New Side-Channel Attacks Impacting Modern CPUs: Collide+Power, Downfall, and Inception
August 9, 2023
Cybersecurity researchers have unveiled three new side-channel attacks that could potentially compromise modern Central Processing Units (CPUs) and leak sensitive information. The attacks, named Collide+Power (CVE-2023-20583), Downfall (CVE-2022-40982), and Inception (CVE-2023-20569), follow the discovery of a fresh security vulnerability affecting AMD's Zen 2 architecture-based processors, known as Zenbleed (CVE-2023-20593).
Daniel Moghimi, a senior research scientist at Google, explained that Downfall attacks exploit a critical weakness present in billions of modern processors used in personal and cloud computers. This vulnerability allows a user to access and steal data from other users sharing the same computer. In a potential attack scenario, a malicious app installed on a device could employ this method to steal sensitive data such as passwords and encryption keys, effectively bypassing Intel's Software Guard eXtensions (SGX) protections.
The issue originates from the memory optimization features implemented by Intel in its processors, particularly those with AVX2 and AVX-512 instruction sets. This allows untrusted software to circumvent isolation barriers and access data stored by other programs. The data breach is accomplished through two transient execution attack techniques, Gather Data Sampling (GDS) and Gather Value Injection (GVI), the latter combining GDS with Load Value Injection (LVI).
Intel has categorized Downfall (also known as GDS) as a medium severity flaw that could lead to information disclosure. The company is releasing a microcode update to address the issue, although it may result in a 50% performance reduction.

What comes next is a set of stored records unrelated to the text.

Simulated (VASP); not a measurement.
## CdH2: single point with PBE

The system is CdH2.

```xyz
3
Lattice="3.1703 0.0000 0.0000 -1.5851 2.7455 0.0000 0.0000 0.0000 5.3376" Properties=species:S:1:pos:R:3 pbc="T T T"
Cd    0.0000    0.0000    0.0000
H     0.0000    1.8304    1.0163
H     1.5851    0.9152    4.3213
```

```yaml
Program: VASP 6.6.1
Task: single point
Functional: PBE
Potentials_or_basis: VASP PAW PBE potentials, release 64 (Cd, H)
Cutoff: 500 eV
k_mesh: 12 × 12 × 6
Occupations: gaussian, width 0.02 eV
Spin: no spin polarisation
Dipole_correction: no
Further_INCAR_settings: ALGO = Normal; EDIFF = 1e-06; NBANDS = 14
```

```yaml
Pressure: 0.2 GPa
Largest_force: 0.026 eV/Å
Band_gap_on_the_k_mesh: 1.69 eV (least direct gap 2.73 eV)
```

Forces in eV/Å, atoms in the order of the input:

In related news, the chipmaker is also working to fix a number of flaws, including a privilege escalation bug in the BIOS firmware for some Intel(R) Processors (CVE-2022-44611) that arises from improper input validation. A remote attacker within Bluetooth proximity to the victim device can corrupt BIOS memory by sending malformed Human Interface Device Report structures, according to Jeremy Boone, a security researcher at NCC Group.
Concurrently, there's Inception, a transient execution attack that leaks arbitrary kernel memory on all AMD Zen CPUs, including the latest Zen 4 processors. Inception manipulates the transient control-flow of return instructions on all AMD Zen CPUs, combining Phantom speculation (CVE-2022-23825) and Training in Transient Execution (TTE) to allow for information disclosure similar to branch prediction-based attacks like Spectre-V2 and Retbleed. AMD has provided microcode patches and other mitigations, stating that the vulnerability is only potentially exploitable locally, such as via downloaded malware, and recommends customers employ security best practices, including running up-to-date software and malware detection tools.
The final side-channel attack is an unusual software-based method named Collide+Power, which could be used to leak arbitrary data across programs and from any security domain. This problem arises from shared CPU components, like the internal memory system, combining attacker data and data from any other application, resulting in a combined leakage signal in the power consumption. Mitigations must be deployed at a hardware level to prevent the exploited data collisions or at a software or hardware level to prevent an attacker from observing the power-related signal.